The young crowd (and one old hipster) lap up the dreamy sound of 'Limit to Your Love' (a cover of the original track by Feist) as it builds to a reverberating climax. After Blake released it as a single last year, he became known in the world of dubstep, but then there’s the undercurrent of something else in his music - a different genre entirely, hidden underneath the drums and mellow synths.
‘The Wilhelm Scream’, a track from Blake’s eponymous debut album, is named after a movie sound effect for when people die, often when falling to their death, although the scream isn’t sampled, the lyrics refer to “falling, falling, falling” and there is an impending sense of doom as the ambient noise joins together to form a pulse, then a jarring wave of sound.

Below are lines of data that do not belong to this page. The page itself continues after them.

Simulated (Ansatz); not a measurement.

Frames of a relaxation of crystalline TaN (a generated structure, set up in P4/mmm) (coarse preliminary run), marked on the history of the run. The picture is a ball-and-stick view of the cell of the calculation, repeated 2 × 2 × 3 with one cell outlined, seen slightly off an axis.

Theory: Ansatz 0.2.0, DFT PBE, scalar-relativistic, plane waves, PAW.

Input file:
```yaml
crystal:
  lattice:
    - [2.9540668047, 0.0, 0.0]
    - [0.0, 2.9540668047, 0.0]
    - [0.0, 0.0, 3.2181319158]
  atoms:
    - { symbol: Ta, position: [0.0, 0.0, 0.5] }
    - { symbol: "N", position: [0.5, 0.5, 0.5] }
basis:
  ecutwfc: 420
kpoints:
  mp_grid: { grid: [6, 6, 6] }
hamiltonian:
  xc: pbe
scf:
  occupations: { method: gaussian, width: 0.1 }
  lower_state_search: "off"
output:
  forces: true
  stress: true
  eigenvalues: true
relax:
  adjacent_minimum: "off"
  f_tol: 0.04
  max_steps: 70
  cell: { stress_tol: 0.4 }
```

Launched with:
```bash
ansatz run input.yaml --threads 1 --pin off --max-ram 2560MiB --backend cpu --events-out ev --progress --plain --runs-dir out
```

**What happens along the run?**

Sometimes Blake’s music is so electronically smothered that sounds become disconnected from their origins. A guitar chord becomes a dolphin’s shriek, keyboard notes morph into a blip noise on a radar monitor and drum beats become the rapid whir of helicopter blades.
Wood percussion punctuates ‘Lindisfarne’, a two-suite melodic ballad. The words have been electronically warped so it’s hard to distinguish them. The murky result might once have been folk music before the distortions made it more stilted. Similarly, ‘A Case of You’, a Joni Mitchell cover, retains some of the whimsical blues of the original, but it sounds like you’re listening to it under water.
Blake came second, after Jessie J, in the BBC's Sound of 2011 poll, which is awarded to promising new musicians. There’s been a lot of talk about whether this threw a spotlight on him too early on. Interestingly, he hasn’t bowed to the pressure. With his brown-haired head bent and bobbing to the beat, he appears to be focused inward, almost unaware of the audience which spills into the aisles. You get the impression he could just as contentedly play to an empty room.
There’s a self-assurance about Blake, and in the diversity and experimental nature of tonight’s set. The sound is unsettling and hard to pin down, but the electronic modulation is deceptively artful.